We’d probably want to keep the analysis simple and local, however, so we’d likely still miss the bug in this code:

int x; int *b = &x; if (cond) return x;

P.S.
Richard, I’d like to say thank you for fixing PR16054 (Missing
“uninitialized” warning). Spotting such uninitialized bugs without
running static analyzer is very helpful in a C primer course.

=) You’re welcome!

Richard Smith wrote:

This is tricky to fix in general;
Michael's patch addresses one particular corner of this,

Ah, now I understand what Michael tried to do.

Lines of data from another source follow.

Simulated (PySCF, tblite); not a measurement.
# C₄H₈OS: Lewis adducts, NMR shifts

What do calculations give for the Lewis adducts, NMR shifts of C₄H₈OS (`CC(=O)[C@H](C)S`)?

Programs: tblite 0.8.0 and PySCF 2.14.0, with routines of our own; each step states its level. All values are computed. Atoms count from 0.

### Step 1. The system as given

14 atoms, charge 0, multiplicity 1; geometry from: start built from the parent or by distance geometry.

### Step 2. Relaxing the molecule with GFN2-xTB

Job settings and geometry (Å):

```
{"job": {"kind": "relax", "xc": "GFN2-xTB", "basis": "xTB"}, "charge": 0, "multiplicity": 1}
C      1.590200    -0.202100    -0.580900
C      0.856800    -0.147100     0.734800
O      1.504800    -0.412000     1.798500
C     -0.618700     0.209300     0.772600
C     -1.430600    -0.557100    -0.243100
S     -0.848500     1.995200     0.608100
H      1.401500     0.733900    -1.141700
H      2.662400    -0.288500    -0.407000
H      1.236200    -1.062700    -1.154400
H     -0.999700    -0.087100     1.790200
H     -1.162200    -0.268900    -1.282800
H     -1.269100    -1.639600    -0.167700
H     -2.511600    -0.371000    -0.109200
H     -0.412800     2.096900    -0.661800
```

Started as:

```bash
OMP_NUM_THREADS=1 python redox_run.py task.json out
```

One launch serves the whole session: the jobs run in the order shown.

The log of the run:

In general, we would like to look at the context in which '&x' appears,
and determine if that context could possibly store through the pointer
or save it somewhere.

Such contextual analysis would be nice :wink:

FWIW, gcc can warn about uninitialized variables whose address are taken
only when optimization is enabled.
(Without optimization, gcc behaves similarly to clang.)

Regards,
Michel

Got an implementation here and it passes all the tests! :slight_smile: (Actually
had to change one test since it was relying on (void)&x marking 'x' as
being initialized).

So cases like:

  int x; (void)&x; return x;
  int x; int* y = &x; return x;
  int x; bool b = (&x == 0); return x;
  int x; bool b; b = &x; foo(b); return x;

Will give an "uninitialized" warning on the return.

While cases like
  int x; int* y = &x; foo(y); return x;
  int x; int *y = &x; int *z = y; return x;

Will not show an uninitialized warning.

More technical details:

1) When I encounter a "Address Of" operator, I mark the child
DeclRefExpr as being in a "Pending" state. If it remains in the
pending state, then we treat it the same way as we would an "Ignore"
and Clang will identify the variable as being uninitialized (provided
nothing else is done with the variable).

2) If the "Address Of" is assigned to a non-pointer variable, then we
mark the child DeclRefExpr as being in the "Pending" state.

3) If the "Address Of" is assigned to a pointer variable, then we mark
the child DeclRefExpr as being in the "WaitForRef" state. In this
case, we will store it for later processing and store which variable
it was assigned to. Along the way, if the pointer is used, we will
make sure to remember that it was used so we can later mark the
"Address Of" variable as being potentially initialized.

4) After the initial visits using ClassifyRefs, I do one last pass
through the stored "Address Of" expressions that were assigned to
pointers and check to see if those pointers were used and change
classifications as necessary.

Thoughts?
If this general idea/direction/functionality looks good, I'll write up
some tests and send it over to cfe-commits.

uninitialized-warning.patch (9.39 KB)